The Blueproject Foundation returns to its origins to mark its fifth anniversary: a homage to the passion of artists such as Warhol, Fontana, Basquiat and Klein, as well as to the organisation’s creator, Carlo Salvi

So many artists have shared this passion for blue, but none like Klein, who defined it as “the invisible becoming visible” Warhol is represented twice, with a Statue of Liberty and with a blue, of course, Mickey Mouse

Carlo Salvi was a man in love with blue. He said it was lucky and that it brought him eternal youth. His entire wardrobe was blue as well as all of the objects around him, from his crockery to his car. The works of art he collected were no exception. From Warhol, Fontana, Basquiat and – it goes without saying – Yves Klein, with his very own International Klein Blue. So many artists have shared this passion for blue, but none like Klein, who defined it as “the invisible becoming visible.”

One of the last wishes of Carlo Salvi was to open an art foundation in Barcelona. However, he did not live long enough to see his wish come true and died in 2010. But three years later, his daughter Vanessa, who worked on the project with him, inaugurated the Blueproject Foundation in Barcelona’s Born (Princesa 57), a made-to-measure tribute, in all its blue glory.

Following Salvi’s death, his collection was spilt up and passed through various hands, but Vanessa’s efforts bore fruit and she reunited a number of the most emblematic works. The opening of the collection did not cause much of a stir, despite the importance of many of the pieces and despite the fact that such works are not that easy to find in Barcelona.

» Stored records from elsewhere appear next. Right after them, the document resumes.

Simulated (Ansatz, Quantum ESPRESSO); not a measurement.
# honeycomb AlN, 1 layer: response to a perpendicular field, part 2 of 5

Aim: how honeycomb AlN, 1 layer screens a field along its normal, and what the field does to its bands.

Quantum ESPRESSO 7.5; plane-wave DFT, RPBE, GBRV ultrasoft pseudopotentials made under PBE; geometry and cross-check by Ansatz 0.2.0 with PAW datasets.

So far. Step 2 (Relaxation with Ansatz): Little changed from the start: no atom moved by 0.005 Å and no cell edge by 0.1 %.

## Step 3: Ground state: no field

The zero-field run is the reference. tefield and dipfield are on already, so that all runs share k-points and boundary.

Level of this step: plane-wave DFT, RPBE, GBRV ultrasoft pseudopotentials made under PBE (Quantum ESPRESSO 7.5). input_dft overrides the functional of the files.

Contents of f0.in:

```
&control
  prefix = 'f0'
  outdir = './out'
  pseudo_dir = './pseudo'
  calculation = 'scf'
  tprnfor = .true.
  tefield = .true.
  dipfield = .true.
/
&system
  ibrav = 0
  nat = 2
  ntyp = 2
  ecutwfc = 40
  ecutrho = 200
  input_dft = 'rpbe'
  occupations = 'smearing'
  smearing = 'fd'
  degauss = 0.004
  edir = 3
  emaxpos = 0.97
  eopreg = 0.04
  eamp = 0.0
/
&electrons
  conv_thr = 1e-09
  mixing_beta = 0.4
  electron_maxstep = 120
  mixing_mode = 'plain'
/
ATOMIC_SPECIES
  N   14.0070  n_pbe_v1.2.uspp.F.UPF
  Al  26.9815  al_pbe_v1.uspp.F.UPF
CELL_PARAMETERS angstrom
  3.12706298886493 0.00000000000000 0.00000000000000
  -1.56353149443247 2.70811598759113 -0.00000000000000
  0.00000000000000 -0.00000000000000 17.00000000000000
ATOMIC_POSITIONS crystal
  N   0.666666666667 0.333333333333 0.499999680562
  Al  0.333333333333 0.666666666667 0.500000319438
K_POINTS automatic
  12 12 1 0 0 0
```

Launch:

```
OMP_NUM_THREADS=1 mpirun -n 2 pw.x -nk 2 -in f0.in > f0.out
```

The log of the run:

Renato Della Poeta, from the foundation’s artistic team explained: “We opened without making too much fuss. Nobody knew anything.” Now, in its fifth year, Blueproject is a space fully integrated in the city’s artistic and cultural circuit and has chosen to reunite the same works, with minimal changes, that formed its opening show. There is time until November 4 for the public to enjoy the exhibition. Even so, Vanessa Salvia assures those who might miss out on the event that it will not be the last time the Blueproject Foundation will hold the exhibition. “Whenever we want to celebrate, this is exactly how we will do so. In this way, we will always have my father present,“ she said.

Yearning for purity

The Still Blue exhibition is infused with a yearning for purity, some 11 works that Kandinsky philosophised as “calling man to infinity and awakening in him the yearning for the pure.” The Russian’s work is not present, but that of Yves Klien is, in the form of a sculpture of a Venus that in 2013 was not part of the repertoire. It is new, together with a fibre optic installation by Daniel Buren. Blue seemed to drive Salvi to insanity, much as Basquiat’s Rebel was painted, as he agonised over approaching death, the left-handed artist painting with his right hand as the left no longer could.

Meanwhile, Warhol is represented twice in the exhibition, with his portrait of the Statue of Liberty and with a blue, of course, Mickey Mouse. And Fontana is there as well, something with scenery trimmed with an indescribable silence. The name of the North American Mark Tansey is well known, but his work is seldom seen in Spain and indeed in Europe in general. Here we find his work inside a visually balanced puzzle, unravelled inside a world of blue. Much like art in general, which already has this, an idea which often seems something but, in fact, finally turns out to be something far more powerful.

art

The importance of being blue

American essayist and contributing editor at Harper’s Magazine, Rebecca Solnit, says that “the world is blue at its edges and its depths...” and she talks of the “blue of distance.” This is the blue that she says fills lost spaces, “the light that does not touch us, does not travel the whole distance, the light that gets lost, that gives us the beauty of the world, so much is in the colour blue.” Way back in the 15th century, many European artists began to use blue so as to experiment with volume, in search of something that Leonardo da Vinci would perfect. He painted Ginevra de’ Benci in 1474, using different shades of blue to make some things “appear more distant than others.” If you let your eye travel beyond Ginevre, in the distance you will see his blues create detail in the trees and the town. In 1507, he mastered the idea of applied perspectives in the Mona Lisa and the world of art changed.